A blog by the staff of the Thomas Ford Memorial Library
Looking up is like looking into the bottom of a well—up sixty feet to the street level of Cleveland… Down here in a ditch alongside a crumbling wall of masonry is a hobo campground—blackened embers, chicken feathers, dirty wet excelsior, empty tin cans labelled ‘Do Not Take Internally Will Cause Blindness’… Streets here are short passageways between factory walls and boxcars.
Over the course of three years, from September 1935 to August 1938, a dozen mutilated bodies were found in the rough and tumble Kingsbury Run area of Cleveland. The murderer—occasionally known as “The Cleveland Torso Killer” and sometimes as “The Mad Butcher of Kingsbury Run”—was never found and is often thought to have carried out similar killings elsewhere in Ohio and in Pennsylvania. The most shocking fact of all, though, is that the mystery of the killer is matched by his or her anonymous victims: depression-era transients and hobos. Only two of the twelve bodies were ever identified, despite a wealth of physical evidence.

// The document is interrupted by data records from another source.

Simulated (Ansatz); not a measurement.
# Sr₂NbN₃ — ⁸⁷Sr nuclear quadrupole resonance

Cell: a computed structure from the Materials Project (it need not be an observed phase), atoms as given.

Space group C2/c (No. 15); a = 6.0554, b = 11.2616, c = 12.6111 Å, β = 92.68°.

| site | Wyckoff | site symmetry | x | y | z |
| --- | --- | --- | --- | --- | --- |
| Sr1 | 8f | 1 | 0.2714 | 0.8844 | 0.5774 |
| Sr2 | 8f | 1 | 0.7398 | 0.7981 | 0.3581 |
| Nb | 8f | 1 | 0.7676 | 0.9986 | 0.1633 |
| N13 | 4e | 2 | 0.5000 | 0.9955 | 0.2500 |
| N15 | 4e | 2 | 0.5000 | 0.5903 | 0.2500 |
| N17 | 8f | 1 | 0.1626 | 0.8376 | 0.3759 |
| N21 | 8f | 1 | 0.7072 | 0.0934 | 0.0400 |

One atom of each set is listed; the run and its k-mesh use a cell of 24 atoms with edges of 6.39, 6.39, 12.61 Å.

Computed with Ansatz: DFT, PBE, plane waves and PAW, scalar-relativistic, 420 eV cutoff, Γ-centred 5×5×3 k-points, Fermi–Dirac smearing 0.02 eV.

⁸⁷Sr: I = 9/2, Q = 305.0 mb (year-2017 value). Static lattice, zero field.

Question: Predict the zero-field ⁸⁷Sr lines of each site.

John Bartlow Martin’s short, novelistic account of the murders is probably so memorable largely because the killer shares much of the focus with those nameless victims. Sure, we get the matter of fact (but still bloody) details of the killer’s methods. We’re also privy to the Cleveland detectives’ discussion of what type of person might do these things. But the story’s central question is really about the victims. How did ten people go missing without actually being missed? How come no family, friends or acquaintances recognized them from their highly publicized descriptions?
No, “Butcher’s Dozen” is not a piece for the squeamish, but it’s more than just gory. It’s a bleak, scary look at the darker side of society at a particularly dark time in our history. Definitely one of the more eye-opening pieces of true crime I’ve read in awhile.